Lance Armstrong finished 22nd in the Tour of the Gila’s opening stage on Wednesday, a 153km road race that was capped by a grueling climb.
Armstrong returned to the five-day race for the second straight year and said the New Mexico event compares favorably to the narrow, twisting climbs of European racing. The Gila race has more than 7,600m of climbing and 542km of road racing — a good early-season test.
Its biggest advantage, however, is that traveling to New Mexico doesn’t require a time zone change from Armstrong’s Colorado training base.

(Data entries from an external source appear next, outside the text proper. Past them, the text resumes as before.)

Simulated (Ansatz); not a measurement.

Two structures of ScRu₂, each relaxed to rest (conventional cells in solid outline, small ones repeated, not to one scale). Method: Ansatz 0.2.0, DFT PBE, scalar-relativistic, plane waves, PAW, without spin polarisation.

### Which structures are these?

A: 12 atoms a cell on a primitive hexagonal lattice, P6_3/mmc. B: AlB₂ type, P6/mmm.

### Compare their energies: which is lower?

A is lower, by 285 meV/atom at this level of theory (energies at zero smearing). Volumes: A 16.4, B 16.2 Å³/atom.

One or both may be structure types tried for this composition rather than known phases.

“It gives me some race stages,” he said. “Plus, it’s a big field. There’s the altitude. There are a lot of pluses to being here.”
Armstrong’s RadioShack teammate, Levi Leipheimer, won the opening stage after breaking from a pack near the finish of the steep ascent in the foothills of the Gila Mountains. Leipheimer won the Gila’s overall title last year and had to work harder to win the opening stage this time.
“I definitely had to suffer more,” Leipheimer said. “I haven’t been at elevation much this year. I’m still hurting. It’s tough. There’s nothing as painful.”
Armstrong and Leipheimer are using the Tour of the Gila as a buildup to next month’s Tour of California. Because the California race was pushed back a few weeks this year, the New Mexico event has drawn a stronger and larger field.
■TOUR DE ROMANDIE
REUTERS, FLEURIER, SWITZERLAND
Slovakia’s Peter Sagan enjoyed another outstanding day in his breakthrough season by winning the first stage of the Tour de Romandie on Wednesday.
Sagan, a 20-year-old former mountain bike specialist, won two stages of the Paris-Nice race last month and he outpaced the field again on the 175.6km stage from Porrentruy to Fleurier, Switzerland — a bumpy stage that proved too demanding for Britain’s Mark Cavendish.
Running second after Tuesday’s prologue, Sagan proved he was also at ease in bunch finishes when he outshone Italian sprinter Francesco Gavazzi and Nicolas Roche, the son of former Tour de France champion Stephen.
“I didn’t feel too well on the first two climbs of the day, but much better on the third,” said Sagan, an all-rounder who might be pretty hard to dislodge from the overall lead.
When Cavendish started to drift back on the roads of the Val de Travers, Sagan’s Liquigas teammates set a quick pace to leave the Briton as far back as possible and he eventually crossed the line more than nine minutes behind the winner.